Berta Caceres was accused of illegal possession of a firearm. After an eight hour trial, testimonies by military and police officers, who had conducted a search of her vehicle, were ultimately considered insufficient evidence. Berta, who had been closely monitored and forbidden from leaving the country, has been cleared of all charges and has had her rights to free travel restored.
It became evident that members of the army contradicted themselves. The police had done no investigation and had merely parroted the army’s version of events.
“The military officers were the ones who planted the weapon so that they could arrest us, they always look for a way to mess with our friends”, said Tomas Gomez, who was arrested at the same time as Berta, but quickly released. “If Berta hadn’t been released, there would have been huge mobilizations in several municipalities”, he added.
Berta is the latest target of the Honduran government’s attempts to criminalize legitimate dissent. She has been helping communities to peacefully mobilize against government and business interests to defend their lands.
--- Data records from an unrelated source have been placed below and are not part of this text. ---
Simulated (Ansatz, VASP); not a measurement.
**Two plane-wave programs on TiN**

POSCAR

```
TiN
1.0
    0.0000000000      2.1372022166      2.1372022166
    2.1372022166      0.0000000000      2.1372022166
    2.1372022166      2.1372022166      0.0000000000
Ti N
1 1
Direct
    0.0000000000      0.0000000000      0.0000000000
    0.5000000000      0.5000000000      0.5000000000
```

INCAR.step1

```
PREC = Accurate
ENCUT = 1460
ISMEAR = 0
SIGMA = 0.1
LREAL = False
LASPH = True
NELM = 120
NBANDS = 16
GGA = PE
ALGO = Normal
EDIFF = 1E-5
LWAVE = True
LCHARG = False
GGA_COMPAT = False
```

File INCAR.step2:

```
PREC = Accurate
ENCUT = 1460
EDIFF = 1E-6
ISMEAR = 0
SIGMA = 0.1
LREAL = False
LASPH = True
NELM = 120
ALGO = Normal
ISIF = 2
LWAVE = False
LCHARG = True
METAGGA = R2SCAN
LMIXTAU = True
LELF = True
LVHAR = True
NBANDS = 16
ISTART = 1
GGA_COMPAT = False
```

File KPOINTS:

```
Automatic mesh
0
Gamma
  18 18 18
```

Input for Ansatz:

Delegates from more than 40 organizations across Honduras arrived in the city of Santa Barbara, where the trial took place, to show their solidarity with the indigenous rights campaigner.
“What bothers the regime the most is that communities are mobilizing, and are far from being afraid, because they are aware of the value of the natural resources of their territories”, said Tomas.
The humanitarian situation in Honduras worsens by the day and many organizations believe that most communities are threatened, militarized and under a permanent state of siege. This trend is expected to worsen with the coming presidential elections in November.